In 2008 a landowner in Cabot applied to mount six AT&T cell phone towers on a silo located on their property. Fourteen individuals, including neighbors and residents of Cabot, filed a petition with the Zoning Board of Adjustment challenging the infrastructure permit.
Originally, it was proposed that the equipment used to support the six AT&T panel antennas would be located entirely within the silo. However, the continued usefulness of the silo was called into question by the necessary adjustments (i.e. cutting a door in the bottom of the silo) that would accompany this proposal. It would be necessary for the support equipment to be outside of the silo in a storage shed. This triggered local Regulations, which required that the applicant plan to include a six-foot-high fence to surround the storage shed. See Town and Village of Cabot Zoning Regulations. The applicant still planned for the six AT&T panel antennas to be located on the outside of the silo.
The Town and Village of Cabot Zoning Regulations also require telecommunications facilities to be at least 1,500 feet from residences. Here, the silo and the equipment shed would be located within 300 feet of one of the individuals challenging the infrastructure permit, and within 1,500 feet of 4 other residences. Therefore the proposed antennas were in direct violation of local Regulations.
The Zoning Board of Adjustments held several public hearings concerning the regulations and the presence of the antennas. Despite these Regulations, the Zoning Board of Adjustment determined that siting the antennas on the silo would have a de minimus impact on the surrounding properties and land use planning in the area. For this reason, the Zoning Board of Adjustment issued a conditional use permit that approved the antennas. The challenging residents appealed to the Vermont Environmental Court in July of 2008.

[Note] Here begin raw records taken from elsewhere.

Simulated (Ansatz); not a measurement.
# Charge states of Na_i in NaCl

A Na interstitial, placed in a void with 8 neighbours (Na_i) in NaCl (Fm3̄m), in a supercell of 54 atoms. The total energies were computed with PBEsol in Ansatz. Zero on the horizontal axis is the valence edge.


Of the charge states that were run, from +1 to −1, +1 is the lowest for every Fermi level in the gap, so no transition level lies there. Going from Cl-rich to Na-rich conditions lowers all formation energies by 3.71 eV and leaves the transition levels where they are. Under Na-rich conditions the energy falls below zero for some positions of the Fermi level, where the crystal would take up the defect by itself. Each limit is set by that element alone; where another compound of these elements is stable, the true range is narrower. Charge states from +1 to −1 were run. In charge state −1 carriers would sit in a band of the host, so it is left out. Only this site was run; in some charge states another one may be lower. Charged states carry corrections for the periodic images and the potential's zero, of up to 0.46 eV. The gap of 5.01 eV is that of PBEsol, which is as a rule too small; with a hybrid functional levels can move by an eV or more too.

In re New Cingular Wireless, d/b/a AT&T Sousa Telecommunications Permit, No. 162-7-08 Vtec (Vt. Envtl. Ct. Dec. 30, 2009) (Durkin, J.). (2009)
Full opinion available by clicking here www.vermontjudiciary.org
A main concern leading to the appeal was the health and safety of people that could be adversely affected by the presence of radio frequency emissions from telecommunications facilities, like antennas. Before the Zoning Board of Adjustment granted the conditional use permit, the challenging residents presented scientific studies showing that even the “perception of health hazards” arising from telecommunication facilities lowered property values. When the challenging residents’ appeal reached the Vermont Environmental Court, the issue of federal preemption came up because the landowner applying for the AT&T antenna argued that the health hazard concern was the sole basis of the neighboring residents’ challenge.
At first blush, the challenging neighbors have a good argument: granting a permit would violate local Regulations and the presence of the antennas may cause health hazards, or at a minimum, the perception of these hazards may lower surrounding property value. However, to understand why and how the antenna applicants attacked this argument, a refresher in constitutional law will be helpful. The Supremacy Clause requires that federal law “shall be the supreme Law of the Land; . . . any Thing in the Constitution or Laws of any state to the Contrary notwithstanding.” U.S. Const. art. VI, §1, cl.2. This means that when Congress enacts a law, that law “preempts,” or takes precedence over state law. There are three types of federal preemption: (1) express preemption, where Congress uses express language to preempt state law, (2) conflict preemption , where a conflict arises between state and federal law such that a person could not comply with both laws without violating one, and (3) field preemption , where congressional regulation in a certain field is so encompassing that there is no room for a state to regulate. Cipollone v. Liggett Group, Inc., 505 U.S. 504, 517 (1992).
Here, the Telecommunications Act of 1996, a piece of federal legislation, applies to telecommunications facilities such as the proposed Cabot silo. The purpose of the Telecommunications Act of 1996 is “to facilitate the spread of new technologies nationwide . . . ” Id. at 12 quoting N.Y. SMSA Ltd. Partnership v. Town of Clarkstown, 603 F. Supp. 2d 715, 735 (S.D.N.Y. 2009). The Vermont Environmental Court noted that “[o]ne . . . obligation imposed upon municipal regulatory authorities [by the Telecommunications Act of 1996] is to recognize the exclusive authority of the FCC to regulate RF emissions from telecommunications facilities.” In other words, the Telecommunications Act preempts state law regulating the safety of RF emissions. The case that the environmental court used to guide its analysis did not identify the type of preemption (express, conflict, or field) that the Telecommunication Act uses to preclude state regulation.
Nonetheless, without independent analysis, the environmental court concluded that the Telecommunications Act of 1996 preempted any attempts by the challenging residents to argue that radio frequency emissions presented a hazard to human health or lowered property values. The court also concluded that Act also prohibited the Zoning Board of Adjustment from considering these local issues.
This case study demonstrates how the concerns of local residents and determinations by local government—pursuant to Regulations—can be overridden by federal preemption. This case study also shows that local Regulations are not necessarily set in stone—conditional use permits can facilitate infrastructure development. Finally, this case shows the length of time involved in challenging infrastructure developments. The residents challenged the Zoning Board of Adjustment’s permit determination in 2008, and the Vermont Environmental Court handed down a decision on a few, specific issues in 2010. However, the case is ongoing because the Environmental Court did not decide all issues.